Leena Yadav's 'Teen Patti' is an extremely stylish film, very slick and all of that. But somewhere down the line, the film loses out on its content and all that slickness doesn't amount to much. But to give the film's its due, despite its resemblance to '21' from Hollywood, 'Teen Patti' has an interesting premise, revolving around greed and its pitfalls. But the story loses some of its sheen when being translated on screen. There are parts of the screenplay which are quite unclear. One is never really sure what this probability theory is, that the Professor discovers, which helps him rake in all the moolah at the gambling joints. Some figures and equations popping out of his head, don't really explain anything.
Secondly, despite all the noise, there is really no proper interaction between Sir Ben Kingsley and Amitabh Bachchan. In fact, the Big B seems to be doing all the talking, or at least most of it, and Sir Ben, is wasted in a role which has him nodding his head in silence for the better part. So yes, the two great actors share screen space, but there are no firecrackers. Sir Ben's presence is proof of a sheer waste of talent. Why have him in the first place, one wonders?
What could have helped the movie's cause would have been a better written screenplay. Anybody who has the least interest in Maths would not even have a clue as to what the film is talking about. It helps a film's cause if it is accessible to all.
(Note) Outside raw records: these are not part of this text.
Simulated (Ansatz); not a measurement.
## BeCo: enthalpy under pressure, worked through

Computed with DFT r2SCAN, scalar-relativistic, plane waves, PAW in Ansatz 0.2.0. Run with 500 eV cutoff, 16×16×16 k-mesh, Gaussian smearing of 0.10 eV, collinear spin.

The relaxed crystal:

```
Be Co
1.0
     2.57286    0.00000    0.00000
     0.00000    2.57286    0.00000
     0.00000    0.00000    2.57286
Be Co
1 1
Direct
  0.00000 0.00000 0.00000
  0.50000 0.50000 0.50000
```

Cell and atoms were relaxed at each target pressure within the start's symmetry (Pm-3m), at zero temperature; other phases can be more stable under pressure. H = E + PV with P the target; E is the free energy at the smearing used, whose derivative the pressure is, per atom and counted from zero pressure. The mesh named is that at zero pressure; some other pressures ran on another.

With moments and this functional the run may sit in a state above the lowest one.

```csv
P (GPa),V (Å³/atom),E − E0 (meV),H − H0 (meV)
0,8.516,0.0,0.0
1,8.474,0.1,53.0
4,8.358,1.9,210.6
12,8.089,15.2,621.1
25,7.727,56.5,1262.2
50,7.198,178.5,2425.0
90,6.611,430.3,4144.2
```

The film's story revolves around an eccentric maths professor, Venkat (Amitabh Bachchan), whose research papers keep getting rejected by the dean (Barry John). One day, while playing a game of 'teen patti' online, the prof realises that he can predict the winner. Something to do with probability. This time, however, a young professor, Shantanu (Madhavan), encourages him to test his theory in real life.
While it is all maths for Venkat, Shantanu has an ulterior motive as he is in desperate need of money. So, armed with a bunch of students, the two professors go out into the gambling dens in seedy localities, test their theory, and come out winners. It all starts out as a game, at least for Venkat, but it soon slips out of hand. Blackmail and intrigue make their way into the plot and one of the student ends up committing suicide, which signals the end of the game.
The narrative moves constantly from the past to the present as Venkat's character is seen narrating the story to Sir Ben's character. The first half of the movie moves well, with Yadav deftly steering the narrative by building up the mystery about the telephone caller.
But in the second half, the film tends to get repetitive with most of the characters still inhabiting the gambling dens. The climax, when it comes, seems to be a hurried affair. The writers, Yadav and Shiv Subramanyam can take credit for the uneven quality of writing which lifts the film only in places.
In this, her second outing, Yadav displays her skill in a lot of sequences even though she fails to steer the film successfully in the second half. But technically, the film is quite sound, as Aseem Bajaj's cinematography is a treat. The ambience created by the screenplay and the cinematography is superbly enhanced by Salim Sulaiman's music.
Amitabh Bachchan plays the role of the maths professor with total ease and confidence and does a competent job, as always. His acceptance speech at the award function, one of the hallmarks of most of his roles, is quite outstanding and very moving. It's amazing, how he can still continue to move us to tears or joy with his rich baritone.
The Big B is well supported by R. Madhavan, who plays his flawed character quite well. Sir Ben, of course, makes up for a lack of a role with his sheer charismatic presence and leaves one wanting more.
But the real surprise of the film are the four youngsters, who impress with their confidence in front of the camera. Shraddha Kapoor, Vaibhav, Siddharth and Dhruv stand their ground amid the veterans and acquit themselves very well indeed. As for the rest of the cast, Barry John is impressive and so is Mahesh Manjrekar. As for Ajay Devgn, Jackie Shroff, Tinnu Anand and Shakti Kapoor etc, they hardly have anything much to do. On the whole, 'Teen Patti' scores on style, but fumbles on content.